Olly then turns to smoking cigarettes as an example of a self-destructive act, and asks for clarification. Fortunately, Olly is a smart guy, and he already (and correctly) predicts the likely answer that I would provide:
Take smoking for example. I know how bad it is for me, and yet I do it anyway. I know that, continued, it will probably kill me in the end. There is no benefit to be gained from smoking, with the one exception of enjoyment. In the context of the argument that Aaron is making, self-destructive acts could still be considered moral acts. Indeed, they wouldn’t even be considered morally neutral acts, because if we are acting for our own enjoyment, we are acting in a moral way (back to the self-interest standpoint). I may be slowly committing suicide by poisoning my body, yet it would be considered moral within the framework given. Maybe that IS what Aaron is arguing, but if so I’d like clarification.
Olly is right. Smoking cigarettes can be perfectly moral, even if it will shorten your life by 20 years and fill your lungs with tar. If smoking is a value, and you enjoy it more than you enjoy living to 100 years old, then it isn't self-destructive, is it? I think this underscores my earlier claim that value-destruction is avoided by people, but not necessarily physical-self-destruction.
The fulfilling of one's values does not equate with maximum lifespan or even maximum physical health. It equates with maximum happiness. That is why it is perfectly moral for one person to never want to smoke, and perfectly moral for Olly to enjoy smoking. Both people would be fulfilling their own values.
Olly then brings up a good point about self-interested acts that may adversely affect others against their will:
But what if that act, at the same time as being in my own self-interest, adversely effects others around me against their will[?] ...how do you deal with conflicts between self-interested (aka moral) acts and the negative effect of those acts? Which wins, morality or immorality? What’s the trump card?

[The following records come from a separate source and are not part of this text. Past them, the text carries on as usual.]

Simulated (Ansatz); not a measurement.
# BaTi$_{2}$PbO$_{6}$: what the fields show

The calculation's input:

Immorality always trumps morality in that if a self-interested act coerces another individual, then that act is immoral. In other words, if individual A has a value that involves coercing individual B, then the value that individual A holds is immoral. The value should be altered or fulfilled in such a way as to not coerce the other person. This is because if person A's value is coercive to person B, then person A is in fact forcing his value onto person B. Person A would be violating the very concept of "individualism," where every individual is a sovereign entity that wholly owns itself and determines it's own actions and values.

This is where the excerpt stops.